With their two sons and a menagerie of animals domestic and wild, the Bonesteels inhabit a home that is beautiful without being stagy, full of guy energy and busy schedules. At the helm of Bonesteel enterprises is Wyndy, the implacably cheerful nurturer. And driving Bonesteel Films is Paul, a documentary filmmaker who also makes branded entertainment for TV networks like HGTV and the Food Network.
What makes the story of their home all the more compelling is the calamity from which it was born. Their house emerged from ashes, fire having destroyed their Mid-Century Modern home three years ago. The blaze forced them to focus on what they really wanted in a house. It made them define their aesthetic.
“The truth is,” Paul says in their backyard, the space so open that it deadens sound as completely as a voice actor’s closet studio, “once the drama of the fire was over and we accepted that it would be maybe a year that we would be in this mode, we adapted pretty easily. We decided, let’s make the best of it and design a house we want to be in for the rest of our lives.”
Within a couple of weeks of the fire, living in a friend’s house, Paul and Wyndy had drawn sketches that included what they liked about their old place – lots of windows, big bedrooms – and what they wanted in their new one. What they wanted, they decided was something that Frank Lloyd Wright might have designed. Which led them to Prairie, a style Wright created to fit into the long, low lines of the Midwest flats. Working with Living Stone Construction in Asheville, the Bonesteels came up with a contemporary house that is quintessentially Prairie Modern.

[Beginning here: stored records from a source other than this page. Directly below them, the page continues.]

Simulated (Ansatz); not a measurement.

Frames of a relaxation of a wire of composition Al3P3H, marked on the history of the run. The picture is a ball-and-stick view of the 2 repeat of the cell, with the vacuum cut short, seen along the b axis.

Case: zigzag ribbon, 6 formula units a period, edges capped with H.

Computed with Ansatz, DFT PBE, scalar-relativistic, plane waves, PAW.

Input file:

Prairie Modern means a lot of different things, depending on the architects, builders and people who design, construct and live in it. For the Bonesteels, it meant tall windows, crossword-perfect lines and a patio that would be part of the dining room if it weren’t for the wall of glass that separate the two. Their house has traits common to the Prairie tradition – the squat silhouette, the recessed eaves and an open floor plan. It also has the casement windows, the central chimney and clerestory windows. But the styling of the Bonesteel house is thoroughly modern.
To the gently pitched roof common to Prairie, Paul and Wyndy added an aerie of an office and, on the south-facing plane, they put in several solar panels that produce some of the electricity the family needs. The 3,030-square-foot house, with four bedrooms and three and a half baths, is heated and cooled via a geothermal system. It is a certified Energy Star and Green Built North Carolina home with passive solar design.